Datasets used are from MoleculeNet [1]. We also include the csv files of the data in the data folder. [1] Wu, Zhenqin, Bharath Ramsundar, Evan N. Feinberg, Joseph Gomes, Caleb Geniesse, Aneesh S. Pappu, Karl Leswing, and Vijay Pande. "MoleculeNet: a benchmark for molecular machine learning." Chemical science 9, no. 2 (2018): 513-530.

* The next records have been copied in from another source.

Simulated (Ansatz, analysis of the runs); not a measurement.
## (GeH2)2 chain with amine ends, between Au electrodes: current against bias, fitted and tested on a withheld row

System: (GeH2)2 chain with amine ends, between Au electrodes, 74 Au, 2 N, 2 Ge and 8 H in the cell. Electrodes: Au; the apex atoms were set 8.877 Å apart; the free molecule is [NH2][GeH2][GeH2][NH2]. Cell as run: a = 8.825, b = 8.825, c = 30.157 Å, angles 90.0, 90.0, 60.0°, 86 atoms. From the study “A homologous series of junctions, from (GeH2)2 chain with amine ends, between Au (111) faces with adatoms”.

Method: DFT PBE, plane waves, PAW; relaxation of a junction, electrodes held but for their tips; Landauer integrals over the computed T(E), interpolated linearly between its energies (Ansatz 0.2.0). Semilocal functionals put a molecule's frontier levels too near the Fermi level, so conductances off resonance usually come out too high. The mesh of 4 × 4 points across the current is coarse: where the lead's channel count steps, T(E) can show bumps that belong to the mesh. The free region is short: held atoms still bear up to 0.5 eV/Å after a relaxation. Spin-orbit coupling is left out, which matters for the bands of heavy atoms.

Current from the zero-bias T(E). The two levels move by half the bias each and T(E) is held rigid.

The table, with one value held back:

### Generate rdkit features
python scripts/save_features.py --data_path bbbp.csv --features_generator rdkit_2d_normalized --save_path bbbp.npz --restart
### train CD-MVGNN model
CUDA_VISIBLE_DEVICES=0 python train.py --data_path ../data/bbbp.csv \
--features_path ../data/bbbp.npz --no_features_scaling \
--split_type scaffold_balanced --dataset_type classification --epochs 40 --metric auc \
--model_type dualmpnnplus --init_lr 1.5e-4 --max_lr 1e-3 --final_lr 1.5e-4 --batch_size 32 --depth 4 \
--hidden_size 4 --ffn_num_layers 4 --ffn_hidden_size 2 --dropout 0 --weight_decay 1e-7
The training settings for each dataset is also provided in the scripts folder, which can be run by
bash <dataset>.sh
The environment can be created by
conda env create -f environment.yaml